Naturalistic Ornament
The fondness for naturalistic ornament is no doubt due primarily to the instinct of imitation, which inclines us to like what we have seen before and can recognize without difficulty. That this fondness is so persistent is due to our failure to distinguish between the functions of pictorial and decorative art. It is the proper function of a picture to set forth an appearance of nature, whereas it is the sole function of ornament to adorn useful forms, and to make them as agreeable as possible to the eye. To do this ornament must, as we have seen, become an integral part of these forms, adapted to their structural peculiarities, and without any independent character of its own. Thus the rose in a carpet, wall paper or drapery stuff is not in any proper sense a picture of a natural rose. It is simply a means of adorning or embellishing a textile surface, and as such it shares in the nature of the textile and becomes a part of it. In the degree that the rose is designed to copy nature accurately, and to reveal a separate existence apart from the textile, it ceases to be good ornament and becomes a poor picture, and is just as objectionable as any other poor picture would be if it were repeated every few inches.
Ornamental forms are used not only for their purely esthetic value as an ornament or enrichment of structural forms, but also, in many schools of ornament, as symbols, or signs employed to represent and suggest an idea. Thus the trefoil was used in Gothic art not only to embellish structure, but also as the symbol of the Trinity, as the lotus was used in ancient Egypt and throughout the Eastt as the symbol of fecundity and ever-renewing life. Historic ornament is sometimes symbolic, like that of Egypt; sometimes esthetic, like that of Greece; sometimes both esthetic and symbolic, like that of Persia. Primitive art is largely symbolic, while as man advances in intelligence and culture he has less need for a symbolism as such, and is more and more concerned with the esthetic value of all ornamental forms. Thus even when through the influence of religious ideas ornament retains a markedly symbolic character it is more and more expressed in modes based upon symmetry of form and harmony of color, and thus designed to appeal to the sense of the beautiful as well as to the understanding.

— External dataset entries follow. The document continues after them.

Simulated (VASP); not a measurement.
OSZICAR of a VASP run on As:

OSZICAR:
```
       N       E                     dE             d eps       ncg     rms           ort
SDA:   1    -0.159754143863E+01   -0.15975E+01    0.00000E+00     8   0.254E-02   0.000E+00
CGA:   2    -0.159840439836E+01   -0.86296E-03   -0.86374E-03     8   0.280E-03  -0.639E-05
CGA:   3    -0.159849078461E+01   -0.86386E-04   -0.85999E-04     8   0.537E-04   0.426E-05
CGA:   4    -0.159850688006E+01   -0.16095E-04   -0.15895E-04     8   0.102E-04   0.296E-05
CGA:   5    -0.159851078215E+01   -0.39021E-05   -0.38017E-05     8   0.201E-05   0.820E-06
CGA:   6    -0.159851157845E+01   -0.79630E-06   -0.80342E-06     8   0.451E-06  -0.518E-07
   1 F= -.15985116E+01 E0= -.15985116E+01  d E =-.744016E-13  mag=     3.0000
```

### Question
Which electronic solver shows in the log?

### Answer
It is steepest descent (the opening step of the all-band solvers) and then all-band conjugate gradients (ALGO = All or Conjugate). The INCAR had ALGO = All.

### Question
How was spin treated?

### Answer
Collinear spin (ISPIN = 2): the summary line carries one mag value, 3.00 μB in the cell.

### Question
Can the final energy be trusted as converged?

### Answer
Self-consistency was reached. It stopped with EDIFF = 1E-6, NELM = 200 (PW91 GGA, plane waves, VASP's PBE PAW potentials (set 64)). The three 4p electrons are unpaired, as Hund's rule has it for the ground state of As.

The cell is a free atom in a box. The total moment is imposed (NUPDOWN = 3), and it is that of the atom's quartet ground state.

Present-day secular ornament is purely esthetic. It employs symbolic forms without reference to their meaning, and only in so far as they are intrinsically pleasing. Yet the pleasure of the decorator in his work, and the pleasure of each of us in his home, is greatly enhanced by a knowledge of symbolic ornament. It is a thread that unites us with the life of the past, a light that reveals a little of the immense and shadowy reaches of human thought and aspiration. Any one can see the beauty of ornament in the swastika or gammadion fret as used to embellish the apron of an eighteenth-century English table. The initiate alone sees twenty-five centuries beyond England to Greece, and twenty-five-fifty-perhaps a hundred centuries beyond Greece to the immemorial East; for the swastika recreates in his imagination that dim time when man tried with a few crude marks to express the daily wonder of the sun's forward course across the heavens, as the lotus and the tree forms of Oriental rugs reveal to him primitive man's awed consciousness of the mysterious generative forces of nature, and half lift the veil from ancient and all-but-forgotten faiths.
Ornamental art was old-probably thousands of years old-at the time of the cave-man. Its historical development can be traced backward in existing monuments to the middle kingdom of Egypt, while there is sound reason to believe that some of the ornamental forms found in modern rugs from Turkestan have persisted unchanged for more than six thousand years. While ornamental forms and symbols have for thousands of years been spread from one land to another, through commercial intercourse and by the tides of immigration and conquest, so that the whole subject of the rise and evolution of ornament is enormously complex, we can say that in the development of European civilization there have been nine great character- istic ornamental styles: in the ancient world, the Egyptian, the Greek and the Roman; in the medieval world, the Byzantine, the Saracenic and the Gothic; and in the modern world, the Renaissance, the Cinquecento and the Louis Quatorze. Several of these styles have had two or more strongly marked modes-as Doric and Alexandrine Greek, or Romanesque, Lombard and Norman Byzantine-while the sub-variants in different countries and among different peoples have been almost innumerable.
The student will, of course, note that historic ornament and historic decoration are by no means the same thing. Many of the so-called period styles in decoration and furniture have been developed since the rise of the last great ornamental style, and have drawn their ornamental detail from whatever historic sources suited the designers. Thus the ornament of the Louis Seize and Empire styles in France, the Adam style in England, and the Biedermaier style in Germany is adapted from classical antiquity.